What makes America great? It is the fact that many nations merged in one New World to make a city on a hill. Over two hundred years ago, our Founding Fathers created a new nation based on liberty and equality. Our motto, E pluribus unum, expresses the fact that one new people was created out of a multitude of peoples. Each brought its strengths, ideals, and virtues to the United States of America. Because of this, America has some unique talents and virtues. We created the motion picture industry and made it great. Other nations have imitated us, but no foreign film industry has ever really competed with Hollywood. We survived many hardships, and so did our film industry. In the toughest of all times, Hollywood took the key to true success in that business. With wisdom, honesty, and integrity, the Motion Picture Production Code, which was adopted in 1934, was a guarantee for the continuance of America’s fine ideals in the film industry. America is based on equality, respect, and trust. Under the Code, the Golden Era was created, during which these American virtues flourished, since the Code truly inspires equality. All films are equal when they are sealed by the Production Code Administration, and all viewers all equal because everyone can see every film. The Code also encouraged filmmakers to aspire to greater levels of American patriotism in their films.

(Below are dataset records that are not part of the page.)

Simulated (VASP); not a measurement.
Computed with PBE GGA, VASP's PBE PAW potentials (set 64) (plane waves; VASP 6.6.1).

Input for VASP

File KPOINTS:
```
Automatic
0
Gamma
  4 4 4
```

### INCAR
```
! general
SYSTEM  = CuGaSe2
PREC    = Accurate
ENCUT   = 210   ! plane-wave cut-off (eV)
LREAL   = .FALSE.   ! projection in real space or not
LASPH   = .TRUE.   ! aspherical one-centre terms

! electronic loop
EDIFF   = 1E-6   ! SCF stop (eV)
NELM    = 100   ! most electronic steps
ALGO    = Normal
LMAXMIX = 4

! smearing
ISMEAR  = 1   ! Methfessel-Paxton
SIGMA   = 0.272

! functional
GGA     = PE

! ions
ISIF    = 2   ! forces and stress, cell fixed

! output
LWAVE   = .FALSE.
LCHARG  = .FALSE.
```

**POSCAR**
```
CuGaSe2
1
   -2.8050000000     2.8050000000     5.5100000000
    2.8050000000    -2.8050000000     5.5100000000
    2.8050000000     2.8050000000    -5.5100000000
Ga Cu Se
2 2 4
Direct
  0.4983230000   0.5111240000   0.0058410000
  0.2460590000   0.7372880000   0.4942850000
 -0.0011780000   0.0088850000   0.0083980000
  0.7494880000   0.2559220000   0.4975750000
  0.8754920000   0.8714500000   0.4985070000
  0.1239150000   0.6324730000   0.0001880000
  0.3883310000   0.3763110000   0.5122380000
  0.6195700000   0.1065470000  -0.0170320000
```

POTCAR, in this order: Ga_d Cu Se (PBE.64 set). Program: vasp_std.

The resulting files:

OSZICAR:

In 1942, Yankee Doodle Dandy was released. With James Cagney as George M. Cohan, it was a huge success. It featured dancing, singing, and a marvelous story. No one cared that it changed many details of Cohan’s life; it captured the spirit of a grand old showman. The pictures spans over sixty years, and the effect is amazing. It begins in 1942 after the opening of I’d Rather Be Right with an aged Cohan as the lead, impersonating President F. D. Roosevelt. When he is called to the White House by the President himself that evening, George is worried. Once he gets there, though, he begins to tell F. D. R. the story of his life. There is a flashback to the day of his birth, the fourth of July in 1878. As he travels through his life’s story, the audience is able to see it in vivid, lively detail. George, his mother, his father, and his sister go from the Four Cohans, a theatrical family playing all over America, to the biggest success on Broadway. The story is filled with amazing dancing from James Cagney, wonderful songs, grand numbers, heartfelt sentiment, and touching romance between him and his sweet little wife, Mary. One minute, you are laughing at the comical antics on the stage or a clever line quipped by the leading man. The next, you are sniffling at the tenderness or tragedy of a serious moment. Finally, you are marveling at the amazing talent which was possessed by the famous Vaudevillian who became hopelessly stereotyped as a gangster. I won’t tell you the whole story; I want you to see it for yourself. You can rent or buy this film at Amazon and Youtube, where it is in its glorious, original black and white form. I will just tell you what I love about this film.
For any fan of James Cagney, it is always a treat to see him doing what he loved best, singing and dancing. He considered himself to be a song and dance man rather than an actor. Although he was a hoofer on the New York stage in his early career, he didn’t get to dance when he first came out to Hollywood in 1930. It wasn’t until his fourteenth film, Footlight Parade of 1933, that audiences learned just how talented he was. Yankee Doodle Dandy gave Jimmy Cagney plenty of opportunities to kick up his heels and leap around the stage. He displays a different dancing style in this film than in his usual dancing, since he copied the stiff-legged style of his character’s real subject, George Cohan. Most of the time he speaks musically rather than sings, but when he does actually sing, you will hear that he has a nice voice. He used this sprechstimme to be more like Mr. Cohan. If you have seen Footlight Parade, you know that he usually sang more musically, since he did in “Shanghai Lil” in that picture. Of course, I needn’t tell you that he acts well in this picture, since anyone who has ever seen a Cagney film knows that he could act. It is refreshing to see a picture where he doesn’t sock anyone in the jaw. He was an admirable fighter, and no one can deny the fact that he was one of the best tough guys, but he had a very endearing quality which takes the forefront in this picture. Even in his toughest roles, there is something likeable and even sweet about him. I think his genuine niceness shines through even the nastiest characters he played. No matter how much you should despise some characters, you simply cannot because they are played by James Cagney. Thus, it was not difficult for him to play a character whom the audience should like.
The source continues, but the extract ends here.